Saturday, January 25, 2025

Asynchronous programming 2 - filling in the types

For the sake of a quick introduction, I've glanced over some things in part 1. Here I want to come back and show them.

Let's start with a small code snippet similar to what was shown in part 1:

func(context, arg)
{
  ...
}

Future fut1;
fut1.chain(func, context, executor);

Note that there are no types in this snippet, I've dropped them to avoid getting mired in them. Let's fill them in, and the answer might vary depending on the specific asynchronous library.

Let's start with the function argument arg. Note that it's not explicitly mentioned anywhere in chain(). That's because the argument comes from the future fut1, it's the value that becomes stored in it. So if, suppose, the type of fut1 is actually Future<int>, the argument might actually be

int arg

but the more typical solution is to pass the whole input future as an argument:

Future<int> arg

Except that normally the futures wouldn't be copied but passed by reference. And considering in how many places they get referred to, the only reasonable way is to use either reference counting or garbage collection. Reference counting is more natural for C++ and C, so the type would become:

shared_ptr<Future<int>> arg

Next, what is the function's return value? Being an asynchronous function, its return value must be returned through a Promise. Moreover, that Promise's Future side needs to be returned at the time of the chaining, so the chaining becomes (assuming that the returned value is of type double):

shared_ptr<Future<int>> fut1;
shared_ptr<Future<double>> fut2 = fut1.chain(func, context, executor);

But how will  the function know where to return that value? It has to receive that result Promise as an argument too:

void func(context, shared_ptr<Future<int>> arg, shared_ptr<Promise<double>> result);

Since the result is returned through an argument, the normal function's return type becomes void. It's the responsibility of the function to make sure that the result promise will be completed, however this doesn't have to happen by function's return time. Instead it can schedule some other code that will complete this promise later (for example, by chaining it from some other future that it creates). Which, yes, is another potential source of errors when the promise completion gets forgotten in one of the branches of execution and the rest of logic gets dealocked waiting for it. The way to debug this is to have the library keep track of the futures that have some dependency chained to them but haven't been completed and haven't been scheduled to run and haven't been chained to something else. However this can also be a normal intermediate state of a future being still prepared, or of a future stored in some data structure to be found and completed later, so the program can't just abort every time on seeing such a future. Instead it has to be a tool that can run and list all the suspicious futures whenever a deadlock is suspected. Or there can be a special flag that would let the future be temporarily excepted, that gets cleared on exiting the constructing scope unless explicitly preserved. Then any con-compliant future without this flag can be an immediate reason for a program abort, but if the flag gets mismanaged, the deadlocks could still happen. As I've said many times before, the asynchronous programming is fragile and hard to debug.
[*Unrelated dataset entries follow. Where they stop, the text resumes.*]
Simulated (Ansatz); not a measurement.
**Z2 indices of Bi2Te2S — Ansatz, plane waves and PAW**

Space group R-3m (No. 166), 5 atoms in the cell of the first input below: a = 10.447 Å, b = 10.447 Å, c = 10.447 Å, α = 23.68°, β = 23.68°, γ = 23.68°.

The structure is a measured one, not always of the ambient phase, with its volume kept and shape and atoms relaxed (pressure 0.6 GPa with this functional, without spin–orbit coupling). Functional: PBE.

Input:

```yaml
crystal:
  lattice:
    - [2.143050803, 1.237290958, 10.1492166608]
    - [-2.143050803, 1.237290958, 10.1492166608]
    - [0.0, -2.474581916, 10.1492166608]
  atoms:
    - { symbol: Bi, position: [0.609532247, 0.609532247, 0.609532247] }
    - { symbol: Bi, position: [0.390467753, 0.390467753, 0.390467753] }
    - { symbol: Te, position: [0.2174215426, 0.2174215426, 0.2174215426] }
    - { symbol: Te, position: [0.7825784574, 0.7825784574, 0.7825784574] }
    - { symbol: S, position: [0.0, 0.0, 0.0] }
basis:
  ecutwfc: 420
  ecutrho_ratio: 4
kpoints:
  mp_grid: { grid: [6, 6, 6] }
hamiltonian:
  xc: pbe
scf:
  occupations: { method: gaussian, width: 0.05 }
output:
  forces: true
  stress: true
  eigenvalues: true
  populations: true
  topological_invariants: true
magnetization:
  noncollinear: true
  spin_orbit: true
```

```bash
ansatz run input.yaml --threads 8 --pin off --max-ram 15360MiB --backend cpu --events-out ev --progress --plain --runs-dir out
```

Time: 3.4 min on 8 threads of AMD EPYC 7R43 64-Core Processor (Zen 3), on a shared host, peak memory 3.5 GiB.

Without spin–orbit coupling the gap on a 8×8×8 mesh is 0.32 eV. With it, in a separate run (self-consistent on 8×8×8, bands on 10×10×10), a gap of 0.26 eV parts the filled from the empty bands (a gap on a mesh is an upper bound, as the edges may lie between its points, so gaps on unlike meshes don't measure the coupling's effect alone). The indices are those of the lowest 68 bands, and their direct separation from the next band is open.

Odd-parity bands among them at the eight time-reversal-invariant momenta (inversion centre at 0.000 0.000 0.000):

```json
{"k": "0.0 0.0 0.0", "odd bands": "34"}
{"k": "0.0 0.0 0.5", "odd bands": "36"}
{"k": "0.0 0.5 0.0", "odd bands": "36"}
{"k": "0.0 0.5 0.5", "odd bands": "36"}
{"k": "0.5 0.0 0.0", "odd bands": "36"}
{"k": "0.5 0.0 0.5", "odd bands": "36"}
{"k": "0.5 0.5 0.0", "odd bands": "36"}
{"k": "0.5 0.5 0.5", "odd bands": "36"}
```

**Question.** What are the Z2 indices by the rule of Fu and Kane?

The executor would generally also be a shared_ptr. The final part is the context. Which is normally also a shared_ptr to some object. What object, depends on the function. Consider a classic function:

int func()
{
  int a = get_a();
  int b = get_b(a);
  return a+b;
}

If the functions get_a() and get_b() can block (and I've made get_b() dependent on a to make the execution sequential), in the asynchronous form this function gets split:

struct FuncContext {
  int a;
};

Future<int> func()
{
  auto ctx = make_shared<FuncContext>();
  shared_ptr<Future<int>> futa = get_a();
  return futa->chain(func2, ctx) // use default executor
    ->chain(func3, ctx);
}

void func2(shared_ptr<FuncContext> ctx, shared_ptr<Future<int>> arg, shared_ptr<Promise<int>> result) {
  ctx->a = arg->value();
  get_b(ctx->a)->chain(result);
}

void func3(shared_ptr<FuncContext> ctx, shared_ptr<Future<int>> arg, shared_ptr<Promise<int>> result) {
  int b = arg->value;
  result->return_value(ctx->a + b);
}

This highlights how the asynchronous code is typically written:

  • There are two kinds of asynchronous functions: the "head parts" of the actual meaningful high-level functions, like func(), and the split-out internal fragments of the meaningful functions, like func2() and func3(). They're usually written differently, the heads taking the arguments just like the common functions and returning a future with the result, where the fragments are tied to some future representing the result of another asynchronous function call, do the next step of computation until calling another asynchronous function, and then return the result of that function as their result (at least in this pattern where the fragments are pre-chained in advance).
  • The context carries the values between the fragments, and is an analog of a stack frame in a normal function. It's possible to fine-tune each step's context but that's usually more trouble than worth, so other than for some obvious optimizations (such as b here not getting stored in the context because it's used in only one fragment), it's much easier and better to just carry the same context throughout all the fragments.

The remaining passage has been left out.